Joe McGinniss’s cover story in Conde Nast’s Portfolio on Gov. Sarah Palin is almost too well-researched to be dismissed as a hit piece. Over six pages, McGinniss, who covered Alaska’s oil boom in 1975, takes us deep into the world of the state’s oil-and-gas industry, the challenging terrain, the murky politics, and the Byzantine relationship between politics and big business. A reader who comes to the topic with no familiarity with the issue comes away more knowledgeable, and for that McGinniss deserves credit.
But the article’s argument doesn’t always mesh with the details. To many readers of Conde Nast’s other publications — The New Yorker, Vanity Fair, GQ — the Republican star Palin is, ipso facto, a villainess. Had Portfolio run a story that reads, “Palin’s gas-pipeline plan has an element of risk but could work,” some readers no doubt would have complained that a previously respectable business magazine had suddenly scrapped its credibility by serving up a puff piece about the Cruella de Vil of the liberal imagination. (The cover photo has Palin in the snow in a fur-collared jacket.) Instead, the Portfolio piece follows a simple tune: Whatever decisions Governor Palin makes about this massive, complicated project, she is always wrong.
Palin is accused simultaneously of empowering the oil companies and of being needlessly antagonistic to them; she’s the lone impediment to the project but foolishly overlooking numerous unresolved obstacles; she’s accused of making a risky bet on the future value of natural gas and simultaneously blamed for not acting quickly enough in light of the world’s rapidly expanding energy demands.
BIG OIL: VICTIM OR VILLIAN?
At times, in Portfolio’s telling, Palin’s main motive is harming oil companies, no matter the collateral damage to her state. McGinniss charges that she “built a career out of puffing up dragons she could then slay.”
She saw the launching of a natural-gas-pipeline project as a God-given opportunity to prove herself bigger than Big Oil. . . . She felt that with [the Alaska Gasline Inducement Act], she’d stuck her thumb in the eye of Big Oil as no governor before her ever had. She was good, and they were bad, and she’d defeated them. She was Joan of Arc at Orleans. . . .
What Alaskans wanted to hear as Palin assumed office at the start of 2007 — what they’d been wanting to hear, in fact, ever since the Exxon Valdez oil spill in 1989 — was that Big Oil, especially Exxon Mobil, was evil. Looking back over their 40-year partnership with the oil multinationals, most Alaskans concluded that no matter how many tens of billions of dollars in revenue the state had received as a result of North Slope production, it should have gotten more. And it would have, according to popular sentiment, if the greedy, crafty, amoral, conniving, duplicitous, and nefarious oil companies hadn’t robbed Alaska blind — in many cases, with the illicitly bought-and-paid-for cooperation of the state’s elected and appointed officials.

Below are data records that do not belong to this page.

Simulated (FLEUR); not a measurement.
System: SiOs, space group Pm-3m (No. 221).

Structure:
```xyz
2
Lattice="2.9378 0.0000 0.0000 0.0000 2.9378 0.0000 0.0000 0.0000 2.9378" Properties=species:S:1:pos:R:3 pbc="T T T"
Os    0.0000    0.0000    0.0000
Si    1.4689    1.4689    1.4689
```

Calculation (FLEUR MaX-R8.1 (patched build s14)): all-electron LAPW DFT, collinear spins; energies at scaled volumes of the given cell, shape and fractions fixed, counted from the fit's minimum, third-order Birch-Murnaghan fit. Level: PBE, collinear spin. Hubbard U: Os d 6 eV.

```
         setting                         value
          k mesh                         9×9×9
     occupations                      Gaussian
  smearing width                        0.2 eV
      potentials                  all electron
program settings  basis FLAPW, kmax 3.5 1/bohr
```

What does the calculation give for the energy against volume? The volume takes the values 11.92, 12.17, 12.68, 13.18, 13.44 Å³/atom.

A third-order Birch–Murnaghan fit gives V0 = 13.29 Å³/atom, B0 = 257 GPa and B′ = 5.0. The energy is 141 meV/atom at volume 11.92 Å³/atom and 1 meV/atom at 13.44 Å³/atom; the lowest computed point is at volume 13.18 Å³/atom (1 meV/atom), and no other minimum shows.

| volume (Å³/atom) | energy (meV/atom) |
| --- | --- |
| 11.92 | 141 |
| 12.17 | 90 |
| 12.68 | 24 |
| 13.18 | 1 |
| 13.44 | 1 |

Perhaps that derision is fair; Palin’s populist streak has always been clear, and she’s been accused of seeing the world in black and white. But when McGinniss needs to paint the big oil companies as bad guys, they suddenly cease being victims of a runaway populist fury. Then Palin’s wary stance sounds pretty well justified. The article refers to Big Oil as “the industry that had ruled Alaska like a colonial master for 40 years” and details bribery and secret deals:
Then-Governor Murkowski, who had been secretly negotiating a gas-pipeline deal with the oil companies, fired Tom Irwin, the commissioner of the Department of Natural Resources, after Irwin questioned whether Murkowski’s secret talks were legal. Six Irwin aides resigned immediately, the negotiations went nowhere, and Murkowski became as unpopular in Alaska as Saddam Hussein.
Anger at the oil companies grew stronger still over the next two years. In 2007, an FBI investigation led to the conviction of a number of Republican political figures who had accepted bribes from the head of an oil-services company in return for their votes supporting oil-tax legislation and other favors.
McGinniss at first shakes his head at Alaskans’ resentment of oil companies and their belief that the industry exploited Alaska with the “illicitly bought-and-paid-for cooperation of the state’s elected and appointed officials“ and then, two paragraphs later, details . . . illicitly bought-and-paid-for cooperation from the state’s elected and appointed officials.
HAVING IT BOTH WAYS
A key factor determining the project’s future is, naturally, its estimated profitability. The article explains that if natural gas is selling for less than $2 per million British thermal units (MMBtus), the pipeline won’t turn a profit. The article notes that natural gas was at $12 last summer, but by February it was down to about $4.75. This week, gas futures were trading at $4.31.